British Kashmiri groups staged protests in the UK against the Indian government’s decision to withdraw the special status of Jammu and Kashmir, even as UK MPs launched tit-for-tat letters to prime minister Boris Johnson over the issue.
The “Stop Killing in Kashmir” protest saw a group of anti-India banner-wielding protesters gather outside the Consulate General of India in Birmingham on Friday at a demonstration organised by the Tehreek-e-Kashmir pro-independence outfit.
Meanwhile, a group of British Muslim MPs from the Labour Party had issued a letter to Johnson demanding that the UK “strongly condemn” the actions of the Indian government as it described the decision to revoke Article 370 as an “orchestrated coup” by India.
The letter calls on the British prime minister to consider the wider context of the action led by prime minister Narendra Modi. It is drafted by UK shadow minister for justice Yasmin Qureshi and signed by eight other mostly Pakistani-origin.
In a counter-attack, Conservative Party MP Bob Blackman hit back with his letter addressed to the British prime minister on Friday, accusing the Labour Party of breaking from Britain’s long-held position that any matter concerning Kashmir is a “strictly bilateral issue”.

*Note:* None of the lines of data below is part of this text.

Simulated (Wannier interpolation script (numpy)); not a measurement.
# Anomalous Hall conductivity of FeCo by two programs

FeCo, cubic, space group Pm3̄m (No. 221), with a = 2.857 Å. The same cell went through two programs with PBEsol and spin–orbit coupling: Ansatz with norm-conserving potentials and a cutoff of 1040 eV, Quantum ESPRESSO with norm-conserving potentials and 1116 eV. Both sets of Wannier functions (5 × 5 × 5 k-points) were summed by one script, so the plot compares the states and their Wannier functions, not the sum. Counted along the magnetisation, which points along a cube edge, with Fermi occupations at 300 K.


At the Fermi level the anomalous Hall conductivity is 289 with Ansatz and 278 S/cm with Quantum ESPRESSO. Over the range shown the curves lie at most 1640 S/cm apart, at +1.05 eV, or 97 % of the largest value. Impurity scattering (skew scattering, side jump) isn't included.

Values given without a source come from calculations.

Blackman, the north London MP who has been a long-time supporter of Modi, writes in his letter that as a democratically elected government, the Indian prime minister is “perfectly entitled” to implement his party’s election manifesto.
“Constitutional changes are an internal matter for India. There is a widely respected convention that we do not interfere in the domestic affairs of a third country, especially a long-standing friend and ally like India,” he notes.
The Tory MP accused the Opposition MPs of making provocative claims against India which has a long-established tradition of respecting all faiths. The letter attracted support on social media from a wide range of BJP supporters.
“Alongside the (rather effective) political point scoring, Bob Blackman makes very serious points which merit equally serious response from the Labour Party. Surely you can’t allow unrepresentative minority of MPs hijack the long-standing friendship,” said Manoj Ladwa, a BJP supporter and CEO of UK-based media house India Inc.
Downing Street has not made an official statement on the issue but in a read-out of a telephone conversation between Johnson and Pakistani prime minister Imran Khan earlier this week, the situation was referred to as “serious”.
“The leaders discussed the serious situation in Kashmir and agreed on the importance of maintaining dialogue,” the Downing Street statement said.
India has maintained that Jammu and Kashmir is its integral part and the issue of withdrawing special status to the state and its bifurcation are strictly internal to the country.
The UK government has previously expressed “concerns” over the situation in Jammu and Kashmir after India scrapped Jammu and Kashmir’s special status and bifurcated it into two union territories of Jammu and Kashmir, and Ladakh.
“We’ve expressed some of our concerns around the situation and called for calm, but also had a clear readout of the situation from the perspective of the Indian government,” said UK foreign secretary Dominic Raab, when asked about the issue during his visit to the US.
In a previous statement, UK’s Foreign and Commonwealth Office (FCO) spokesperson had said the UK was following developments closely and supported calls for the situation to remain calm.
Prime minister Modi defended his government’s decision to scrap the special status of Jammu and Kashmir and promised all-round development, early and transparent elections and an end to terrorism there.
“Removal of Article 370 is a reality, and it was a well thought out decision,” Modi said during his address to the nation on Thursday on the situation in Kashmir.